Charlie Nilsen Authorization cloudy
Part One of a Two-Part Series
Donna Edwards’ home loan came from a company that is now out of business.
Danielle and Jedadiah Tinlin fell behind on payments on their $230,000 adjustable-rate loan due to a temporary loss of work. But when the Norwood couple tried to contact their lender to work out a repayment plan, they couldn’t get a return phone call – though they did get regular statements about their mounting debt.
“I was getting hysterical,” Danielle Tinlin said. “After three months, they returned a check we sent, saying it wasn’t the exact amount owed.”
Such stories illustrate differences in the current subprime mortgage crisis compared with the early 1990s, when a home market slump also forced thousands of borrowers to come up with alternative payment plans or face foreclosure.
Today, home prices are falling again, but borrowers with subprime loans whose interest rates are adjusting upwards are the most affected, according to the Federal Reserve Bank of Boston. Many wouldn’t have gotten mortgage credit a decade ago.
In some cases, “people got put into products they shouldn’t have had, or wound up in homes they couldn’t afford,” said Charlie Nilsen, New England region manager for Chase Home Finance.
Another difficulty borrowers are experiencing in the current crisis is not knowing who to call about possibly restructuring the terms of a loan. In addition, loan servicers are not always responsive to such inquiries and may not be authorized to change the terms of a loan. And with many subprime lenders are going out of business, there may be no one to answer.
Part of the change is that as recently as 1990, local banks and credit unions controlled nearly 80 percent of the state’s home mortgage market. Today, non-bank mortgage lenders control almost 80 percent of the loan market, according to a 2006 report prepared for the Massachusetts Community Banking Council. With the arrival of mortgage companies on the lending scene, and the advent of the secondary investor market, mortgages today are trading hands more frequently.

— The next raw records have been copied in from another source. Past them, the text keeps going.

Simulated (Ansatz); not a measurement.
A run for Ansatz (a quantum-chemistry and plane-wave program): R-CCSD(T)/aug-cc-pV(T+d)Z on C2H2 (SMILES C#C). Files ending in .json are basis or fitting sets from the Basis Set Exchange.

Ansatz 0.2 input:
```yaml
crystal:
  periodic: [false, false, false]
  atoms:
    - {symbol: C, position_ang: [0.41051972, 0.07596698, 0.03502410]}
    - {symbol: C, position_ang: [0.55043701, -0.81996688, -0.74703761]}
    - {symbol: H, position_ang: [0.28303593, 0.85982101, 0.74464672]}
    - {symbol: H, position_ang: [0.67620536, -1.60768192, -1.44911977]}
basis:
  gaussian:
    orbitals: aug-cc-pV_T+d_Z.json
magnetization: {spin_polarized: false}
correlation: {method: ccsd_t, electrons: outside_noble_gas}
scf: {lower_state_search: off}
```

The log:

Nilsen’s own employer, which services $530 billion in mortgage loans for 2.3 million customers nationally, is one of the top three U.S. originators and servicers of mortgage loans. Subprime loans make up just under 10 percent of its total business.
Nilsen said he’s not surprised by stories such as the Tinlins’ because today’s mortgage market involves so many loan assignments to servicers and buyers of loans on the secondary market that it’s hard to know who’s authorized to restructure a mortgage.
“It’s become cloudier now who’s authorized to work things out,” Nilsen said.
Loan servicers – independent companies or other loan companies that lenders sometimes authorize to issue statements and make deals on their behalf – can be restricted by their contracts with lenders, their own policies or other parties in the type and number of deals they make, according to Credit Suisse, an investment bank that purchases subprime loans.
Their April 2007 report, “The Day After Tomorrow: Payment Shock and Loan Modifications,” which reviewed 30 servicing agreements between major investors or loan originators and servicers, said loan servicers asked to modify a loan may be bound to adhere to specific loss mitigation procedures, maximum numbers of modifications allowed, minimum interest rates to which a loan can be reduced, or instituting trial modifications before making them permanent.
They also found about 40 percent of modifications – trial or permanent – don’t work, and the borrowers end up in foreclosure despite the changes in loan terms. Often this is because lenders are “looking on a very short-term basis” and are “not as concerned about long-term affordability,” said Chris Leonard, the campaign director for Massachusetts Association of Community Organizations for Reform Now (ACORN).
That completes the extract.